Aerynn’s List of Guilt: Books I Own and Still Haven’t Managed to Read Yet
- The Ultimate Hitchhiker’s Guide by Douglas Adams
- As I Lay Dying by William Faulkner
- Diary (or any other book) by Chuck Palahniuk
- The Grapes of Wrath by John Steinbeck
- City of Dreadful Delight by Judith R. Walkowitz
- Anarchy, State and Utopia by Robert Nozick
- Five Dialogues by Plato
- The Elements of Moral Philosophy by James Rachels
Aerynn’s List of Excuses: See Previous List
1. It’s 6 Douglas Adams books in one biblical looking tome and was left in my care by a friend who has been checking in for the last five years or so to see if I have read it yet. The answer is *mostly*. I think the first time through I got all the way to So Long and Thanks for All the Fish before life happened and I set it down for too long.

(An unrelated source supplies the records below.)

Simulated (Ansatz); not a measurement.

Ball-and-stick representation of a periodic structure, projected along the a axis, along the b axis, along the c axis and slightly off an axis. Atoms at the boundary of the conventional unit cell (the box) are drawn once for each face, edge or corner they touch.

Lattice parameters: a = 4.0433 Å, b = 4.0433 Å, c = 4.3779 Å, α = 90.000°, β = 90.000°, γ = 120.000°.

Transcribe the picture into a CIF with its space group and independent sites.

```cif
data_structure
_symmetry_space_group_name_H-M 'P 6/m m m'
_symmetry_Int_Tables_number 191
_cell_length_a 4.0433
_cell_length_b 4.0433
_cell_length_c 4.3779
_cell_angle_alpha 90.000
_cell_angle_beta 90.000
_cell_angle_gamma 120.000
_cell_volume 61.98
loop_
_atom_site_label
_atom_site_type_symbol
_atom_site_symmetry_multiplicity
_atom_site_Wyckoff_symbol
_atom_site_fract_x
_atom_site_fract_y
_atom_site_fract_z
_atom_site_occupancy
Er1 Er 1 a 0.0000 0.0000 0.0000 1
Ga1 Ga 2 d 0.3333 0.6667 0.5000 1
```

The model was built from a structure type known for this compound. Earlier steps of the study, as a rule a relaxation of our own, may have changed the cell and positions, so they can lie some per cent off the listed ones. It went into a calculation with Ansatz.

Since I’ve been informed that I really can’t let too much time lapse between one book of the collection and the next I started re-reading it. There are actually multiple bookmarks in it now from my repeated attempts to take in all 6 books in rapid succession.
2. Bought this at a garage sale where I scooped up an armload of books and was then asked if I’d like to buy the small bookcase as well (I did). Everything else I picked up from these folks was fairly fantastic so I really don’t know why I haven’t made a serious attempt at this one yet.
3. I’ve read the first few pages of this book several times and have always set it right back down – sometimes to re-read favorite parts of whatever I had just finished reading before it. I’ve also checked out some of Palahniuk’s other books from the library and returned them unread. I just can’t get into his stuff.
I don’t know what my deal is. Palahniuk has written a number of popular books, had work adapted to the screen, and I still just can’t find a point of interest in the first few pages of any of his books that I’ve picked up.
4. I haven’t read this yet because I always get tremendous pangs of guilt when I pick it up because I completely klepto-ed it from a friend. Wouldn’t the best solution be for me to read it and return it? Yes, but I haven’t yet.
5. A really neat looking social history on sexual violence in late-Victorian London (think Jack the Ripper), this was a Christmas gift a couple of years ago. I set it down due to typos or some such thing in the introduction. The gift giver has read the book and reassured me that it is well worth the read – I just need to skip over the introduction. I’m not very good at skipping anything so this book has just been sitting on my shelf.
6. I stole this from my parents’ bookshelves so I could read it and no longer have to hear my dad say, “What you really need to do is read that book – Anarchy, Sate, and Utopia – because then you’ll start to understand…” I guess I still need to read Anarchy, State, and Utopia.
7. Picked this up from a used bookstore a year or two ago because philosophy is one area in which I am desperately uneducated and I wanted to remedy that. It sits gathering dust on my shelf and I remain a dunce.
8. Yes, it’s just a textbook but when I started reading it in high school it really opened my eyes. I got it for free from a box of books a college professor had culled from office shelves to be discarded. I made it a significant way through the book before some folks from the church I was attending at the time gave me a lot of grief about reading a philosophy book. That’s completely disgusting, I know. After several threats to chuck the book in the lake I set it aside. Now I mostly want to pick it back up again because I am so irate about why I set it down in the first place.
If anyone has thoughts on any of the listed books or advice on how to get through them I would love to hear it. Some are clearly a matter of just making the time and picking my priorities but others seem like real hurdles. Any thoughts on what I should tackle first from this list? Any guilt books beating like a telltale heart on your shelf?